App stores crawler
Crawler for apple and google stores to get ranking of the best apps by category.
Features
- Concurrent: it uses python 3.5+ async.io lib to get results faster
- Distributed: you can run the crawler from as many machines you want using a centralized db
- Priority to download: as the stores have an infinity of apps, the most ranked apps are updated frequently. We don't need to download all the apps before start the updates.

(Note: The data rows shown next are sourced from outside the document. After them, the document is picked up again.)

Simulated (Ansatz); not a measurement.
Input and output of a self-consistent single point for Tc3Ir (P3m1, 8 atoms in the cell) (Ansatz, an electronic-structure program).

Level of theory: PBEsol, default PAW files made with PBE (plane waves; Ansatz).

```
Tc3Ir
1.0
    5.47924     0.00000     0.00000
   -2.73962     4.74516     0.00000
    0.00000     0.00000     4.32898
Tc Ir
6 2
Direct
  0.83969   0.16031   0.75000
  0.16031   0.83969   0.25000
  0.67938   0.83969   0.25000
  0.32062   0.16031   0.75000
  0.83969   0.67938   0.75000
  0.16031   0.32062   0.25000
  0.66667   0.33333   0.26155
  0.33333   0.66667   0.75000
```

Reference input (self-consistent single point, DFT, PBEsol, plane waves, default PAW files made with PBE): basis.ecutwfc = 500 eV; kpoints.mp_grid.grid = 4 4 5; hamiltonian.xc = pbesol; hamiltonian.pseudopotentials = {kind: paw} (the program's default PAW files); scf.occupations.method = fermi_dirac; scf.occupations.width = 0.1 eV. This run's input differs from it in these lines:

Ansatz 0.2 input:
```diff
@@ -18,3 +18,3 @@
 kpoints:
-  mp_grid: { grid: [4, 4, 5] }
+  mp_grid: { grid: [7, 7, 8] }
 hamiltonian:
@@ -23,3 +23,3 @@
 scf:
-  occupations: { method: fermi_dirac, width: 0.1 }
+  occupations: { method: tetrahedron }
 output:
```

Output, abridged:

- Configurable random range of time to wait between requests to not flood app stores
- Fault tolerant: what happens if the internet stop working for a minute? It handles the error and put the URL to be indexed again
How does it work?
Microservices
There are 2 microservices:
- urldb: handles the queue of which urls must be downloaded, and saves new ones to the queue
- appsdb: handles the apps creation and queries
Crawler
Crawls the categories of the app stores, and than ask for urldb which URLs are next in queue to be crawled. It also send new apps URLs to the urldb to be handled
How to run it?
First of all, create a virtualenv for python 3.6
virtualenv --python=python3.6 env
source env/bin/activate
pip install -r requirements.txt
Run appdb.py
source env/bin/activate
python appdb.py
Run urldb.py
source env/bin/activate
python urldb.py
Run as many crawlers.py as you want, but be carefull to not flood app stores and be blocked.
source env/bin/activate
python crawler.py
The UI
There is a simple UI using material design to query the results. Run a sample python server inside ui directory to make it run
python -m http.server
Open http://localhost:8000/ and there it is:
Tests
To run the tests, project root directory must be in PYTHONPATH:
PYTHONPATH=$PWD py.test